Wouldn't it be better the count method to be designed in a way that it calls the __eq__ function of the (incoming) int object rather than of those in the list?
Write a better __eq__().
def __eq__(self, other):
    return isinstance(other, self.__class__) and other.model == self.model
Edit: I saw it too late. This answer is only related to comparison. tl;dr: Do not compare apples with bananas :-)

For comparison, you need the methods __lt__, __le__, __gt__, __ge__

How can you compare "BMW", "Mercedes", "Audi", "Volkswagen" with a float or integer? How to sort a list with these elements?
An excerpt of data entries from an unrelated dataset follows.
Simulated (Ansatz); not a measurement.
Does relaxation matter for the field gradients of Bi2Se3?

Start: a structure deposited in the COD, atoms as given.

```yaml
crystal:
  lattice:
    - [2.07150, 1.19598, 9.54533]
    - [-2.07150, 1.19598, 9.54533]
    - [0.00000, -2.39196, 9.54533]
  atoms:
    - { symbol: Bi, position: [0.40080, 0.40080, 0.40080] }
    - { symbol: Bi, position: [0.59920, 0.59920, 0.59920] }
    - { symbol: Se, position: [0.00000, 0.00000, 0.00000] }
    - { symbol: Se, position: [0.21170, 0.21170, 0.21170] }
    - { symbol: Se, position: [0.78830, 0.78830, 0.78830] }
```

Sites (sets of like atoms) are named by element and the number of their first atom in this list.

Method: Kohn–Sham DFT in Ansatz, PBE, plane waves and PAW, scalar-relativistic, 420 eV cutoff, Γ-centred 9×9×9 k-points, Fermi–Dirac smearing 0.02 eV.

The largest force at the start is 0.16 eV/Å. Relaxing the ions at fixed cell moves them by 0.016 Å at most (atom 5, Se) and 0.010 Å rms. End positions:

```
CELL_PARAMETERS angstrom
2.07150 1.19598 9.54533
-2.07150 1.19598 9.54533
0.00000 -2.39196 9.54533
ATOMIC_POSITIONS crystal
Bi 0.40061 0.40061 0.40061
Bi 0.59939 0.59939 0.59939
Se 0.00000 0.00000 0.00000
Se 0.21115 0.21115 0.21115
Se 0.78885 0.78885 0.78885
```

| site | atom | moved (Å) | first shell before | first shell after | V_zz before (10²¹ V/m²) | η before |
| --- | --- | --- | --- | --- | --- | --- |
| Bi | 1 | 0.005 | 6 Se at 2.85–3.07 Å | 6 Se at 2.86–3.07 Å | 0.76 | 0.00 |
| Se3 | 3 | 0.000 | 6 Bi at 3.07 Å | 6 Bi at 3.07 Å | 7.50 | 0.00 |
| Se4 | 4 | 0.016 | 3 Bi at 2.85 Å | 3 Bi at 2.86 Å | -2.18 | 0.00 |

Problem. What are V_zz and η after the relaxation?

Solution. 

Example how you could do it, but shouldn't do it.
from functools import total_ordering


@total_ordering
class Car:
    def __init__(self, model):
        self.model = model

    def __gt__(self, other):
        """
        Always False until you find a solution to compare cars with numbers.
        """
        return False

    def __repr__(self):
        return f'{self.__class__.__name__}(model="{self.model}")'


class Bike(Car):
    pass


my_car = Car("Mercedes")
my_bike = Bike("Citybike")

# removed the str, becuase it does not make any sense to compare text to a number
my_list = [1, 3.14, 1, 0, 0, 1, my_car, my_bike]
my_list.sort()
print(my_list)
Output:
[Bike(model="Citybike"), Car(model="Mercedes"), 0, 0, 1, 1, 1, 3.14]
Deanhistad's idea looks like the way to go, however it is seldom a good idea to define an __eq__() method in a class in Python. I think the real question is why do you want to define this method? What's the use case for this? Among other issues, you won't be able to insert Car instances into sets or use them as dictionary keys.
(Mar-08-2025, 02:21 PM)Gribouillis Wrote: [ -> ]Deanhistad's idea looks like the way to go, however it is seldom a good idea to define an __eq__() method in a class in Python. I think the real question is why do you want to define this method? What's the use case for this? Among other issues, you won't be able to insert Car instances into sets or use them as dictionary keys.

The use case is to make a comparison based on your defined criteria.

c1 = Car('Mercedes')
c2 = Car('BMW')

print(c1 == c2)
In addition I might have a list of various objects.
(Mar-08-2025, 07:01 PM)Tsotne Wrote: [ -> ]The use case is to make a comparison based on your defined criteria.

c1 = Car('Mercedes')
c2 = Car('BMW')

print(c1 == c2)
In addition I might have a list of various objects.
If you need to compare cars based on the model, you can simply write the more explicit
print(c1.model == c2.model)
Also if you don't defineCar.__eq__(), the code thelist.count(1) will work because equality defaults to object identity.
Thank you all. This was a very simplified extract from a more complex implementation. However, I got the useful insights.